A journal on cultural, social, and philosophical topics by Oswald Sobrino, J.D., M.A. (Econ.), M.A. (Theol.), a graduate student in Latin at the University of Florida. © 2002-13 Oswald Sobrino. U.S.A.

Friday, July 13, 2007

From the First Eight Centuries of the Catholic Church

I get a lot of questions about the Catholic Charismatic Renewal. I welcome them and pray that I who am still learning may be more help than hindrance. I also pray that the Holy Spirit may continue to give me the joy and humility to make my responses winsome rather than polemical. One book that is of help to me gives the patristic (fancy word for the Church Fathers) evidence from the first eight centuries of the Catholic Church for the role of the charisms (gifts) of the Holy Spirit in the Church's sacraments of initiation (Baptism, Confirmation, Eucharist). I am currently reading the book and have just finished the section on Tertullian (c. 160- c. 225). The Pope recently spoke about him at his Wednesday general audience; look in the category "Church Fathers" in the side margin for the Pope's recent remarks. Now, the first thing to make clear preemptively about Tertullian is that later in life he separated from the Catholic Church (although some dispute how formal a separation it was). Nevertheless, he was and remains a great and pioneering Catholic theologian during his Catholic period, which some think lasted until about 206 or 208 A.D. Tertullian wrote in Latin; he coined the term "trinitas" for the Trinity. So you can see that he is a seminal figure in Catholicism. Otherwise, the Pope would not have bothered to talk about him at length at his Wednesday general audience in Rome.

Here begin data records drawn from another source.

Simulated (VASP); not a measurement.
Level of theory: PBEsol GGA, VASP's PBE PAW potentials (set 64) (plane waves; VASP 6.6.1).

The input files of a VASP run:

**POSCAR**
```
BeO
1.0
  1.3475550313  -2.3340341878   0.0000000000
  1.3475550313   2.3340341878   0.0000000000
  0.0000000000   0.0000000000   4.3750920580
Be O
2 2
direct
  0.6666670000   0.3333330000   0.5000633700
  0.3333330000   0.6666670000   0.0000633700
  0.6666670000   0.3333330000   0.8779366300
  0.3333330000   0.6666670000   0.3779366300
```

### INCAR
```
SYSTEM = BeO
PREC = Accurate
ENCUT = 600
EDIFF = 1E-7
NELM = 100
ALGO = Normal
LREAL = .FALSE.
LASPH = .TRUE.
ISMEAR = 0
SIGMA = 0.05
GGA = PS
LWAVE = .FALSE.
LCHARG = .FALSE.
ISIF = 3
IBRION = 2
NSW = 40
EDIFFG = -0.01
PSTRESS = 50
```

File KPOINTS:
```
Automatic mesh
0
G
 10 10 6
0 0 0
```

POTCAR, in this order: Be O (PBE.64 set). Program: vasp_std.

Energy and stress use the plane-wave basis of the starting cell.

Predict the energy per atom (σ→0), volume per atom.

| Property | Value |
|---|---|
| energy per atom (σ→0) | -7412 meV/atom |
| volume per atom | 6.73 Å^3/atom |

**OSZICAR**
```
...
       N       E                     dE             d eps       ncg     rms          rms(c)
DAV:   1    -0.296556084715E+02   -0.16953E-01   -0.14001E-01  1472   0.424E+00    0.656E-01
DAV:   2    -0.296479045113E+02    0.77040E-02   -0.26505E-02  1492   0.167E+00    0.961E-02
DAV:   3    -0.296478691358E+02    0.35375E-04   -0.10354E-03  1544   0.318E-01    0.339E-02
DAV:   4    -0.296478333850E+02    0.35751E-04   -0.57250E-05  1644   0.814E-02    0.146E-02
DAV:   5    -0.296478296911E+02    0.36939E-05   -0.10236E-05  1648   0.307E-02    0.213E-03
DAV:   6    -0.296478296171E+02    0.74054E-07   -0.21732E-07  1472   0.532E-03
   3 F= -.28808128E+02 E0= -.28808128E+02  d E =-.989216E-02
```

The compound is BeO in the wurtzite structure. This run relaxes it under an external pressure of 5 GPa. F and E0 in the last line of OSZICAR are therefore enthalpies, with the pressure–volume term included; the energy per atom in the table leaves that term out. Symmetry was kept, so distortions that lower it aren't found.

The book I am reading carefully and that I recommend highly is Christian Initiation and Baptism in the Holy Spirit by two Catholic priest-scholars, Fr. Kilian McDonnell and Fr. George T. Montague (by the way, the book is also recommended by Paul Josef Cardinal Cordes who works in the Vatican and who also wrote a fine book on the Renewal entitled Call to Holiness that is also available at Amazon.com). The book is now in its second revised edition, published in 1994 by The Liturgical Press in Collegeville, Minnesota. So far, I am very much impressed by the solid, sober scholarly style of the book. Latinists and patristic scholars will love the copious footnotes giving the Latin texts discussed. More ordinary readers need not fear: they will be able to understand the book with ease.

The book's treatment of Tertullian focuses on his treatise On Baptism written during Tertullian's unequivocal Catholic period, sometime during the years 190 to 200 A.D. (some sources give different dates). Tertullian was a North African Christian catechist and preserves the early Baptismal rite of the Church in that region, which also gave us St. Cyprian of Carthage and, much later, St. Augustine of Hippo. Here is an excerpt of an exhortation to newly baptized adults:

Therefore, you blessed ones, for whom the grace of God is waiting, when you come up from the most sacred bath of the new birth, when you spread out your hands for the first time in your mother's house with your brethren, ask your Father, ask your Lord, for the special gift of his inheritance, the distributed charisms, which form an additional underlying feature [of baptism]. Ask, he says, and you shall receive. In fact, you have sought, and you have found: you have knocked, and it has been opened to you.

Tertullian, On Baptism, quoted at McDonnell et al., p. 108, and also found at Sources Chrétiennes, 35:96 (emphasis added by me).

The thesis of the authors of this scholarly but understandable book is that here we have early Catholics praying to receive the charisms or gifts of the Holy Spirit as newly baptized converts. That prayer to receive or release those gifts is the heart of the Catholic Charismatic Renewal. Vatican II was motivated by a desire to return to the early sources of our Catholic faith, especially in the patristic era. In fact, the famous French term for that return to the sources is "ressourcement." The post-Vatican II Catholic Charismatic Renewal is but one expression of that "ressourcement" or return to the sources of our Catholic faith.

This short post is but a brief, initial taste of this scholarly book. I hope, Lord willing, to write more as I read on in the book; but, given the questions I get, I wanted to introduce this source. I always encourage my readers to read and read and read quality books so that they can think for themselves and decide for themselves in true, informed freedom. (Here is the Amazon.com link to the book, along with three customer reviews.) In my opinion, this book is one of those quality books. And, of course, don't limit yourselves, by any means, to the books that I recommend. Seek out the recommendations of others who are, in what I call, the "papal mainstream," that is, those who enthusiastically embrace the teachings and leadership of, especially, our great recent Popes: Paul VI, John Paul the Great, and Benedict XVI. Notice that by "mainstream" I do not mean the "mainstream" of American culture or the "mainstream" of what is necessarily taught in many parishes. I emphatically mean only the Catholic mainstream whose content is what the Popes as our universal pastors teach, embrace, and encourage for us all as Catholics.